The need to publish blog posts frequently is an accepted maxim among most bloggers and content marketers. If blogs don’t post new content multiple times a week or even daily, page views will fall and the blog will lose credibility. That’s the prevalent belief at any rate.
A few highly-rated blogs recently sought to challenge that viewpoint by experimenting with their posting frequency.
Buffer stopped publishing new posts for 30 days and instead focused on recycling and refreshing older posts. It republished 10 posts during July by changing the publication dates in the copy. All were updated posts w or other variations of evergreen content.
Buffer’s traffic dropped just 4% from the previous month. If it weren’t for an anomalous 16,000 spike in visitors on June 25, unique visits for July would have been down by just 6,000, says Buffer content crafter Kevan Lee.
Traffic from organic search actually increased, due to the updated evergreen content. New publication dates may have helped, since some people filter search results to view only newer articles. Both referral traffic and social media referrals dropped. With fewer new articles, visitors had fewer posts to share.
The Buffer team took the extra time that month to add new information and graphics to older posts, devise new email campaigns, create SlideShares, republish content on other websites, and undertake other marketing activities. Lee said he had high hopes for those content marketing experiments but found the work was more time consuming than expected and results for most projects fell short of expectations.
Another Experiment In Publishing Frequency
The CoSchedule blog tried an experiment from another angle. For four weeks, it tried publishing three posts a week instead of two. Keep in mind that its posts average 2,000 words and have about eight graphics. Average social media shares per post within two weeks after being published dropped from 561 to 325. Page views per post fell from an average of 6,074 to 4,367. Comments per post went from an average of 6.5 to 3.
With more blog posts, total number of page views did increase from 24,299 to 26,204, an increase of less than 8% for 33% more effort.
CoSchedule content marketer Nathan Ellering concluded that the additional page views were simply not worth the effort of creating an additional post each week. Of course, various factors including the topics, publishing days and times, social media strategy, email subscriptions and others could have affected results. However, the posts’ content was quite average, with no outliers, and email open rates remained consistent, Ellering says. He guesses that a drop in social shares caused blog traffic to fall.
“We gave our audience (you guys) so much content to share that you had to pick and choose what was worthy enough for you to share,” he writes. “Even if we published three awesome posts a week, you needed a little diversity in your social shares—not all from one source.”
The CoSchedule experiment, it seems, demonstrated that publishing more content won’t necessarily increase website traffic.
The Moz Experiment
Moz tried reducing its blog volume to about half its normal amount for two weeks, doubling production for another two weeks, and comparing the results to two normal weeks.
Dropping publishing volume by half prompted a 5.6% drop in unique page views on average. “We lost 2.9% of our sessions that included visits to the blog during a two-week period when we cut our publishing volume in half,” Moz content strategist Trevor Klein, calling the decline negligible.

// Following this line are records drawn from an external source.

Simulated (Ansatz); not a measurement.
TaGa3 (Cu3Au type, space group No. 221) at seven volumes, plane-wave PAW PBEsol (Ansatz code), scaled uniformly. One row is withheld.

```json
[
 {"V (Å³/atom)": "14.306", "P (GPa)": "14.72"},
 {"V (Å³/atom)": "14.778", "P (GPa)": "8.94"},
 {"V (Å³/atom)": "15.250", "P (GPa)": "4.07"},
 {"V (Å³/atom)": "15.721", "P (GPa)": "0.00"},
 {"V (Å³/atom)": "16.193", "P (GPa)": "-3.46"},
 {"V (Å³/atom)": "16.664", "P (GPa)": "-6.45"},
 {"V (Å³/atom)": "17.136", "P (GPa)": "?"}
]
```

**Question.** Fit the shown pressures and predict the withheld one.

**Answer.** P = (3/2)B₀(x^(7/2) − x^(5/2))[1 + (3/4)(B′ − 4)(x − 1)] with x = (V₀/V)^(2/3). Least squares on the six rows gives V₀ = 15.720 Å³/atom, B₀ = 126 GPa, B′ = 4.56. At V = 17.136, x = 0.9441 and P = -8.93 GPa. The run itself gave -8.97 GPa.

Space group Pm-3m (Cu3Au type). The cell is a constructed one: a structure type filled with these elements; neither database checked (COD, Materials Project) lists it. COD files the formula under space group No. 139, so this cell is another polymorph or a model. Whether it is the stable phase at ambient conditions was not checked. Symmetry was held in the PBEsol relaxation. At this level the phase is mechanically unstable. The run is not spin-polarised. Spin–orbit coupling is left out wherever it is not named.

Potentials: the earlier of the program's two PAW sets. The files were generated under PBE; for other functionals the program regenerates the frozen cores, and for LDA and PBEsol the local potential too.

Doubling the publishing volume did absolutely nothing to increase the number of unique page views. The finding suggests readers may lack the time to read more than one Moz post a day.
Analysis Of Study Results
The blogs that conducted the research were well-established with dozens or hundreds of quality articles that are well-placed in search engine results. None of the blogs revealed what portion of their visitors came to the new content vs. established content. It’s likely that most visitors arrive at their websites as a result of previously published articles, not new articles. New content probably accounts for a small percentage of blog visitors. Older content sustains the visitor levels. That new content, however, will continue to deliver visitors over an extended period of time as revealed in a study by IZEA titled The Lifetime Value of a Blog Post.
Some may think the research proves that frequent publishing is not necessary or that less frequent posting isn’t harmful. That’s not the lesson, I don’t think. The lesson seems to be that a well-established blog with high-quality existing content can survive a short period of infrequent or even no posting – a small drought, if you will. Existing content will continue to deliver visitors to the website. The study results also show that increased publishing in the short term may not produce proportional increases in web visitors – but is likely to attract visitors over prolonged periods. Not publishing that content will lose those visitors.
High-quality content remains the bedrock of blogging, content marketing, and increasing website visits – especially for B2B websites. A dearth of new content will inevitably reduce website traffic – maybe not right away but certainly going forward, because the website will have a smaller archive of established content that attracts visitors over months or years. Less frequent posting may also cause a reduction in the marketplace presence of the blog and a decrease in loyalty of regular readers
Bottom Line: Experiments by well-established blogs suggest that less frequent publishing of blog posts may not necessarily decrease page views or attract fewer visitors in the short term. The long-term effects of less frequent blog posting are unknown, but likely to result in fewer visits. The research results suggest that managers of corporate blogs should question accepted practices and test alternative posting schedules to determine an optimal publishing schedule. A study on the long-term effects of less frequent publishing would be worthwhile.